TA - Revealing One Of My Favorite Buy And Hold Name Of 2023 - Chart Industries

Summary

  • Prior to its unexpected $4.4 billion Howden deal, Chart Industries had just posted a record Q3 FY 2022 and offered great FY 2023 EPS and backlog guidance.
  • The market was totally surprised by the Howden deal, and Chart shares reversed course, from an all-time high, and quickly got cut in half.
  • The market was concerned about the expensive equity and debt financing required to complete the deal and its new leverage profile.
  • Despite these valid concerns and the fact that Wall Street felt spurned by the deal, the acquisition makes sense and the new blended company is vertically integrated and should be a force that has multiple tailwinds driving future growth.

Yesterday, was one of my favorite market days in a while. My long term, buy and hold, and high conviction bet/ long thesis on TravelCenters of America ( TA ) paid off. I've owned TA shares, with a cost basis of $41, dating back to September 2021. And fairly recently, bought a lot more shares, around $52-ish, on a surprising and irrational sell-off on what I thought were great Q3 FY 2022 results and solid Q4 FY 2022 forward looking commentary, at TA. On September 30, 2021, I shared my in-depth TA write-up: A Quintessential Turnaround . More recently, on November 19, 2022, within my SA Pro Interview article, Value Investing With Courage & Conviction , I shared an updated thesis on TA and re-iterated my high level of conviction. As a number of my readers messaged me, yesterday, as they loved the TA thesis and owned shares, I decided to share one of my favorite Buy and Hold ideas for 2023, with free site readers.

Today, albeit with a bit of a lag, I'm revealing one of my favorite Buy and Hold ideas for 2023. This is a 'burn the boats' type of bet for me, meaning it is high conviction. The company is Chart Industries ( GTLS ) and this is a core investment name held within my portfolio. Strategy, I run a hybrid approach when it comes to my investment process. There are a number of Buy and Hold investments, representing upwards of 40% to 70% of the portfolio, depending on the moment in time and opportunity set. The remainder of the portfolio contains tactical ideas. Again, Chart Industries, notably at its current valuation, very much falls into the Buy and Hold cohort.

The Thesis

Arguably, Chart is one of the best ways to play Europe's move away from the Nord Stream 1 pipeline and Russian natural gas. For perspective, Russia was Europe's largest supplier of gas, supplying roughly 40% of its natural gas. Per the EIA, Russian gas to Europe was 12.4 Bcf/d in 2020 and 10.9 Bcf/d in 2021. In the U.S., current and total natural gas production is roughly 100 Bcf/d.

EIA

What They Do

Chart has four segments: Cryo Tank Solutions, Heat Transfer Systems, Speciality Products, and Repair, Service, and Leasing. I've read and listened to the past three conference calls as well as the November 8, 2022 Howden acquisition conference call. As an aside, Chart conference calls offer some of the most granular and in the weeds details, of almost any other calls I've ever listened to. Chart's CEO, Jill Evanko, is really good at what she does and does a great job getting in the weeds and explaining the business.

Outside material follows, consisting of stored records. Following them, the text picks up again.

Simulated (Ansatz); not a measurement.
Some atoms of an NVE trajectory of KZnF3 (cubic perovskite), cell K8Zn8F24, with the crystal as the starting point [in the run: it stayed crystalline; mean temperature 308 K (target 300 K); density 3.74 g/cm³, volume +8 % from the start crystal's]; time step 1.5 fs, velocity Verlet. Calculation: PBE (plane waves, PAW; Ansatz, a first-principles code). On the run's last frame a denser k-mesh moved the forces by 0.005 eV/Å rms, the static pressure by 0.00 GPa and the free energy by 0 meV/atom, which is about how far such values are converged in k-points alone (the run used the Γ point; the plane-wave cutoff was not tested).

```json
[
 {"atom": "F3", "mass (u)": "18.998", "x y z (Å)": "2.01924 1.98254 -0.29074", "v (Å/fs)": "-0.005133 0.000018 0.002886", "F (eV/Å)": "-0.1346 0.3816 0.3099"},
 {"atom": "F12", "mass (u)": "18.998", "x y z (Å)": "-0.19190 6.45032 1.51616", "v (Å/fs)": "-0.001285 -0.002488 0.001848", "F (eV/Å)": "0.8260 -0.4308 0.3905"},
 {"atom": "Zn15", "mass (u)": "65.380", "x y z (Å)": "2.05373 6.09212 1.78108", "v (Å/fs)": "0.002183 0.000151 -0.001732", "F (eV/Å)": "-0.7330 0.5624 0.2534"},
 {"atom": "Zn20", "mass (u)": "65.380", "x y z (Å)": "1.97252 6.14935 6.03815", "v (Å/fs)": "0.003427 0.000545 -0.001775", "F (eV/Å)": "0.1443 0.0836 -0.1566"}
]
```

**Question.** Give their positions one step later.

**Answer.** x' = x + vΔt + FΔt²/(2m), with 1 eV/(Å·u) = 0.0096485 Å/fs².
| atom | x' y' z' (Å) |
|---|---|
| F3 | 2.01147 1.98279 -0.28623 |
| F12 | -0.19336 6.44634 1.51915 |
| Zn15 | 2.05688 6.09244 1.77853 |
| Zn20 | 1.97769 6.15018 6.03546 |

As this business is extraordinarily complex, referencing Chart's 10-K, enclosed below please find a somewhat pruned description of these four segments.

Cryo Tank Solutions: This segment designs and manufactures bulk and specialized gas cryogenic solution for the storage, distribution, vaporization, and application of industrial gases. They serve both small and large customers and offer engineered and tailored solutions to cryogenic storage solutions in both mobile and stationary applications. These advanced systems use vacuum insulation technology to store and transport industrial gases at temperatures from 0° Fahrenheit to temperatures nearing absolute zero. Chart supplies cryogenic solutions for storage, distribution, re-gasification, and use of LNG. Chart supplies cryogenic trailers, ISO containers, bulk storage tanks, loading facilities, and re-gasification equipment specially configured for delivering LNG into Virtual Pipeline applications

Heat Transfer Systems: This segment manufactures mission critical engineered equipment and technology driven process systems used in the separation, liquefaction, and purification of hydrocarbon and industrial gases that span most gas-to-liquid applications. Chart provides the natural gas processing solutions that facilitate the progressive cooling.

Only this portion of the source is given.